I hope you enjoy this week’s newsletter.

Until next week,

Jana


New study (US): women earn 50% less after having children

Researchers from Columbia University calculate the true cost of motherhood.


Researchers from Columbia University have calculated the true cost of motherhood (US), as reported by Columbia Magazine.

Drawing on two decades’ worth of earnings and employment data for hundreds of thousands of families, the research shows that women’s wages fall by 50% after having children and their wages remain low for many years after.

The study, by Columbia economist Douglas Almond and graduate student Yi Cheng ’20GSAS, along with Cecilia Machado ’10GSAS of Fundação Getulio Vargas’s Brazilian School of Economics and Finance, is the most statistically powerful of its kind.

Whilst previous studies have shown that mothers lose earnings largely because they work less, either dropping out of the labour force or reducing their hours, the Columbia researchers have identified new insights:

  • Even women who were breadwinners before having children, tend to pause their careers and endure huge income losses afterward.

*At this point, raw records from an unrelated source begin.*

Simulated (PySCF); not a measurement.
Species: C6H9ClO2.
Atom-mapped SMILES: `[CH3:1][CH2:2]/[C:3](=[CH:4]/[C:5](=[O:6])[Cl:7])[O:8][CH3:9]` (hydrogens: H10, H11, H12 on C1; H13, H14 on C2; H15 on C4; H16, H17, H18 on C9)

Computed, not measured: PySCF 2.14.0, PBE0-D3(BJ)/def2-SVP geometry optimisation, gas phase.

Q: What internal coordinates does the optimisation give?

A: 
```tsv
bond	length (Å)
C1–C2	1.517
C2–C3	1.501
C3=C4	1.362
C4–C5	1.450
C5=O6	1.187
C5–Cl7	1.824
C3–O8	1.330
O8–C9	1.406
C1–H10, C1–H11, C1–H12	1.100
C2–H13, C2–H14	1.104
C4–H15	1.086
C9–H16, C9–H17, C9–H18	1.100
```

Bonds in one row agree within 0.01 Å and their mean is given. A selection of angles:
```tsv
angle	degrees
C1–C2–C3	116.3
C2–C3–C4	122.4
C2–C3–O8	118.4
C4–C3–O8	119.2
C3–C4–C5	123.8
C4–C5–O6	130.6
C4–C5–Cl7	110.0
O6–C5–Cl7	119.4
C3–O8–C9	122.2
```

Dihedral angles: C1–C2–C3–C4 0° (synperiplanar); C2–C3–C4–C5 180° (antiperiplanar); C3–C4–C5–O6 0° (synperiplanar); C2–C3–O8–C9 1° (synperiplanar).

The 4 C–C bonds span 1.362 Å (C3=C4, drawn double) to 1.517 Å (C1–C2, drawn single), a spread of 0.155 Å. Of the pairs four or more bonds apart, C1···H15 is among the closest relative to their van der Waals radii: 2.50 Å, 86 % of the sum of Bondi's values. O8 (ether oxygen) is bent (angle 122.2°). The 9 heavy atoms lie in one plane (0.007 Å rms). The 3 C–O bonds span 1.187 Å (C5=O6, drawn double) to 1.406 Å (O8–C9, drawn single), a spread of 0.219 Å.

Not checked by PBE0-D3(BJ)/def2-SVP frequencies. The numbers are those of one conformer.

  • One of the largest motherhood penalties in ‘female-breadwinner’ families, where higher-earning women experience a 60% drop from their pre-childbirth earnings relative to their male partners.

  • Women are less likely to switch to a higher-paying firm post-childbearing than men and are substantially more likely to quit the labour force.

  • Strikingly, women out-earning men in the United States are insufficient to alter the within-couple dynamic so as to generate fatherhood penalties, as rudimentary economic theory would predict.

  • Women are more penalised in firms where the leader is a woman ie the firm’s ‘female-friendly’ gender characteristics do not protect female employees from the motherhood penalty, nor do they create a more ‘family-friendly’ working environment as we might expect.

  • We suspect the gendered culture and social norms surrounding parenting would need to change if the large motherhood penalties are to be eliminated.

  • While challenging, changes to established norms are not unprecedented and may hold more promise in reducing the motherhood penalty than proximate policy tools, like “family-friendly” worker policies.

  • The motherhood penalty accounts for the vast majority of the gender earnings gap.

According to Almond, this undercuts a theory that many economists have used to try to explain the motherhood penalty in the past, which states that couples strategically decide to have the lower-earning partner:

The data suggests that many dads who ought to be stepping up and taking charge of the childcare, for the economic well-being of their families, aren’t doing so…

In her own research, Jane Waldfogel, a Columbia professor of social work and public affairs, ‘has shown that many women, if given the opportunity to stay at home with their baby for six to twelve months and then return to their jobs, choose to take it, thus maintaining their careers and avoiding significant wage loss.’

She also adds that: another priority should be to provide universal access to high-quality, publicly subsidised childcare….’where both women and men are able to contribute their full talents to society and the economy’.

The UK has the largest motherhood penalty out of all OEDC

…countries at 40%, which is in line with the US. According to a report by consultancy PwC, women continue to be priced out of work and suffer from a growing gender pay gap because families can not afford childcare in the UK. What follows is often less career advancement and lower pay in a woman’s career.

Based on the PwC report, net childcare costs represented almost a third of the income of a family on the average UK wage, compared with as little as 1% of income in Germany.

However, whilst childcare affordability is an issue, so is the low take up by fathers of shared parental leave. This was estimated at only 2-8% in 2019.

What is clear is that societal and gender norms continue to influence who takes up the majority of childcare.

And this in turn affects women’s career trajectories and earnings; how much they can save and invest in order to grow their personal wealth.

Therefore, women must become intentional about their money and finances from the beginning.

They must focus on protecting and growing their personal wealth even before they embark on having children; in fact, especially so. Crucially, this applies to who they select as their life partner.

The right life partner will not only play an active (equal) role in looking after the children, but they will engage in open and honest conversations about money, financial planning and how to invest from the get-go.

So what are the solutions to the motherhood penalty?

  • Affordable childcare

  • US: increase maternity (& paternity leave) from 12 weeks to 6-12 months

  • A redesign of parental leave policies to support a ‘dual earner-dual carer model’

  • An effective Equal Paid Parental Leave system in the UK

  • And fathers taking more parental leave.